Use Aperture Priority Mode for Creative Control
If you have new camera, or even if you have been shooting for a while and want to learn the basics, this Blog is for you. Of course, you can just charge the battery, pop in a memory card and start taking photos, but you won’t be getting the most from your digital camera. Regardless if you have a Nikon, Canon or other fine brand, follow this blog to learn how to take your photography from good the great. We’ll cover how to preserve family moments, get into sports photography, capture your next vacation, record a beautiful sunset and much more. Camera controls, exposure, composition and editing – without getting too technical. I’ll share some settings for different situations, tell you about my favorite lenses and review camera gear. No matter if you enjoy landscapes, portraits or street photography – you have found the right place. Ok – lets dive in by talking about camera settings. New photographers tend to use Auto Mode, a lot. If they do, they are using their camera like a big, expensive smart phone and are not getting the most of the investment. The camera makes all the decisions for you in Auto Mode, taking away some of your creative ideas like blurring the background or freezing the action. I recommend switching your camera into Aperture Priority Mode. It’s easy, and gives you creative control of your images. In Aperture Priority Mode, you decide on the aperture, or how wide the lens opening will be, and the camera decides on the shutter speed. the result is that you control how much of the image is in focus. That's called Depth of Field. Once in Aperture Priority Mode, rotate the camera dial to change the aperture. Use a small number, like the 2.8 aperture I used to capture the blue jay, to get the subject in focus and the background out of focus.

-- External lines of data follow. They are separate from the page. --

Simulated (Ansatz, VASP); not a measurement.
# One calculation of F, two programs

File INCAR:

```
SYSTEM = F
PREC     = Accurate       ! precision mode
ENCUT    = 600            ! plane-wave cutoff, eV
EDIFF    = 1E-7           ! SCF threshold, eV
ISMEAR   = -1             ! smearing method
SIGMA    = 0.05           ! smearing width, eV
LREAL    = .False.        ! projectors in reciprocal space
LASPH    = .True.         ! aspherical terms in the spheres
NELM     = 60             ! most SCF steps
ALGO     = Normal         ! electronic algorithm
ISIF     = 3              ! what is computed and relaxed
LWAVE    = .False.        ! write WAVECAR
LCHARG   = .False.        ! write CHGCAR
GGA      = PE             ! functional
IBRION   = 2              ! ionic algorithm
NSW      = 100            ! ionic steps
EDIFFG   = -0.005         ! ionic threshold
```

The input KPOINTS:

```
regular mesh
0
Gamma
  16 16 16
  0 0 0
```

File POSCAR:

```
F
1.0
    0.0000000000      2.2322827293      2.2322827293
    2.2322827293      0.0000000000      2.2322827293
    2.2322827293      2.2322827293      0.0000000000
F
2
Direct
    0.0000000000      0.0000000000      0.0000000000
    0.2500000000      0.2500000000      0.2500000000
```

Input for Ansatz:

Switch to a large number such as 16 to get the entire scene in focus. That is what I used to photograph the Payne Stewart statue at the Pinehurst Country Club. It's a good example of a large Depth of Field.
Apertures are measured in f stops, and will depend on the lens you have mounted to the camera. In my example above, 2.8 is sometimes written as f/2.8. The lower the f stop, the more light it will let in to the camera sensor. The difference between an aperture of f/1.4 and f/2.8 is one stop. Experienced photographers say an f/2.8 lens is ‘fast” and they “shoot wide open” to get the background blurred out. That just means they set the camera to the lowest aperture number to let as much light in as possible.
We will go more into apertures, f stops and exposure compensation in other posts. For now, practice using aperture priority mode. It is easy and gives you creative control. One more bit of advice, Google your camera’s make and model, and download the manual to your phone. That way you will have it with you.